Customer service: (555) 123-4567
Contact mobile: 555.987.6543
Fax: 555 456 7890
Toll-free: 1-800-555-1234
Direct line: 5551234567
International: +1-555-123-4567
"""
phones = phone_pattern.findall(text)
print("Extracted phone numbers:")
for phone in phones:
print(f" - {phone}")
# Normalize phone numbers (standardize to hyphen format)

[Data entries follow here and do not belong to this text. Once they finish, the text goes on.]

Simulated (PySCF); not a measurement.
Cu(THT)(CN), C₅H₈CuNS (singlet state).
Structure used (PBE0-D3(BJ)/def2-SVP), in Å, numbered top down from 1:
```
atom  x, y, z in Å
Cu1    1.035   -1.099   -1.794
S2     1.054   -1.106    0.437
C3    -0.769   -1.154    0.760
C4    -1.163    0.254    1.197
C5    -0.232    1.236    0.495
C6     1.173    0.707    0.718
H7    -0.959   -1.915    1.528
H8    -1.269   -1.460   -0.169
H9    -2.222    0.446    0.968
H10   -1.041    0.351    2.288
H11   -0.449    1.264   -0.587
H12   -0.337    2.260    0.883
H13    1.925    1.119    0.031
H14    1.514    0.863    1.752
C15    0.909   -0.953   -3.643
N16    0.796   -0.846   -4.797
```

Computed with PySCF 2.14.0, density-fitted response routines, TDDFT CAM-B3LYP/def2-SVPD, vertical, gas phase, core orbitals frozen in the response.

def normalize_phone(phone):
digits = re.sub(r"[^\d]", "", phone) # Extract only digits
if digits.startswith("1") and len(digits) == 11:
digits = digits[1:] # Remove country code
if len(digits) == 10:
return f"({digits[:3]}) {digits[3:6]}-{digits[6:]}"
return phone
for phone in phones:
print(f" {phone} -> {normalize_phone(phone)}")Write a URL pattern
A URL consists of a protocol (http/https), domain, path, query string, and fragment. A perfect URL regex is extremely complex, but a practical pattern can extract most web URLs. The pattern can also be extended to find bare domains (www.example.com) without a protocol.
import re
# URL extraction pattern
url_pattern = re.compile(
r"https?://" # Protocol (http:// or https://)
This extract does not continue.